Equally important is what Múnera called the “transversal” effect of integral ecology, which in addition to altering what PUJ’s cafeteria buys and impacting on PUJ’s investment decisions, changes disciplines.

“It means that anthropology, sociology, psychology, political science are all working with the idea of sustainability at their centre. The research students and professors undertake is under this model, which is informed by both ecological and intercultural precepts,” he said.

Engaging the ‘different other’

In 2014, PUJ established the Instituto de Estudios Interculturales (IEI) to strengthen conflict transformation efforts in the country. The IEI focuses on helping Indigenous communities who make up (3.4% of the population), peasants, Afro-descendants, who make u p(10.5% of the population), and rural women exercise their civil rights.

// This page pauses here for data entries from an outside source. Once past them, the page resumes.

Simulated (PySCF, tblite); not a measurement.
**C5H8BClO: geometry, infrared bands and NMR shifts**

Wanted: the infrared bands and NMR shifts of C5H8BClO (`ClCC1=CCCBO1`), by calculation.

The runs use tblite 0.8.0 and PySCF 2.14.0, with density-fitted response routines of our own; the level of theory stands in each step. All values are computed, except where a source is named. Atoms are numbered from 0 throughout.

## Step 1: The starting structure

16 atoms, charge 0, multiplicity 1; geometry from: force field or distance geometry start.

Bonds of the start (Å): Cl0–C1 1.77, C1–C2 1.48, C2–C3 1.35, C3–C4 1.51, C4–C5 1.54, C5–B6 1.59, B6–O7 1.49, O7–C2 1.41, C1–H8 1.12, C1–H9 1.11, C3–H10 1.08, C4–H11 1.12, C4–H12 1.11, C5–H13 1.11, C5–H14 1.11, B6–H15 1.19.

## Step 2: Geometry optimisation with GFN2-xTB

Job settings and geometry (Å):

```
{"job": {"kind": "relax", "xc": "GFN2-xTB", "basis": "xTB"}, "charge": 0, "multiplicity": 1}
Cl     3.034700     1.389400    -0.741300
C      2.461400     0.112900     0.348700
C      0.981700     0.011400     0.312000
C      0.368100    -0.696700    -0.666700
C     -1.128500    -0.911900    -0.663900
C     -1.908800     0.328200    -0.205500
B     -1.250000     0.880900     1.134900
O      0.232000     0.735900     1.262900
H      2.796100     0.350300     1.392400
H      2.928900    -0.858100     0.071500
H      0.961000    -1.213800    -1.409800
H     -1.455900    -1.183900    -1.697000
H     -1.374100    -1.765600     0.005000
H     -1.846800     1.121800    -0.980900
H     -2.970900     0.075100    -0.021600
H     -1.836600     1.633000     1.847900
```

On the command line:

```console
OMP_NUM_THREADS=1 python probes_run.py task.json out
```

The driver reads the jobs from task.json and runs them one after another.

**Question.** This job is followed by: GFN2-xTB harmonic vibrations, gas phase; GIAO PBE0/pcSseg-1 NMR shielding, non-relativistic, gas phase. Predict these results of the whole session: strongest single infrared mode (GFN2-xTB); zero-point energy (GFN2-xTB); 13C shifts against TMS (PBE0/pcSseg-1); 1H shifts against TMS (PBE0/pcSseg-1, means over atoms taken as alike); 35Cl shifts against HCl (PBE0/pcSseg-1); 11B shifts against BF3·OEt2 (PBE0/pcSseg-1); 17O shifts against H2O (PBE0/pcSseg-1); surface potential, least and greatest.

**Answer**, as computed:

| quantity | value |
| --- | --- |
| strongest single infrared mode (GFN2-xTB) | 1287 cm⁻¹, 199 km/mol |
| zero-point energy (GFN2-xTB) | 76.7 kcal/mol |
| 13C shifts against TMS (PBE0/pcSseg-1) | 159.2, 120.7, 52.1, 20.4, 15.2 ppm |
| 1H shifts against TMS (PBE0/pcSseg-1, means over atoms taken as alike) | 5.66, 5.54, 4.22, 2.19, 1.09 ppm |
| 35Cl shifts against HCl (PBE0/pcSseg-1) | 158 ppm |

“The aim of these efforts has been to stabilise situations of high tension and open violence to rebuild deep layers of relationships in Colombian society … and to contribute to establishing the basis for a country where conflicts emerge without violence” and which is “capable of resolv[ing] differences without the need to physically, morally or symbolically suppress the other,” says the IEI’s prospectus.

Perhaps the most corrosive outcome of the six-decades of war and the social conditions that led to the insurgency in the first place is the lack of trust between Colombians, with only 5% reporting that they trust their fellow citizens. Such a high level of mistrust “makes it difficult to weave together collaborative networks to promote actions that promote social cohesion and territorial development,” says the IEI prospectus.

To establish the trust that is the sine qua non of the conditions for the groups previously excluded from power to become active in civil society, the IEI enacts in communities beyond the university’s walls principles inspired by St Ignatius of Loyola (1556) – ie, rather than ignoring differences and lack of trust, informed dialogue can lead discord to reconciliation.

In sessions designed to replace a “culture of war with a culture of peace”, participants such as political and social leaders with completely opposite views on politics are given the opportunity to experience the “different other” as a possible ally by working through agendas that include extensive processes of dialogue towards the building of a platform for the transformation of conflict.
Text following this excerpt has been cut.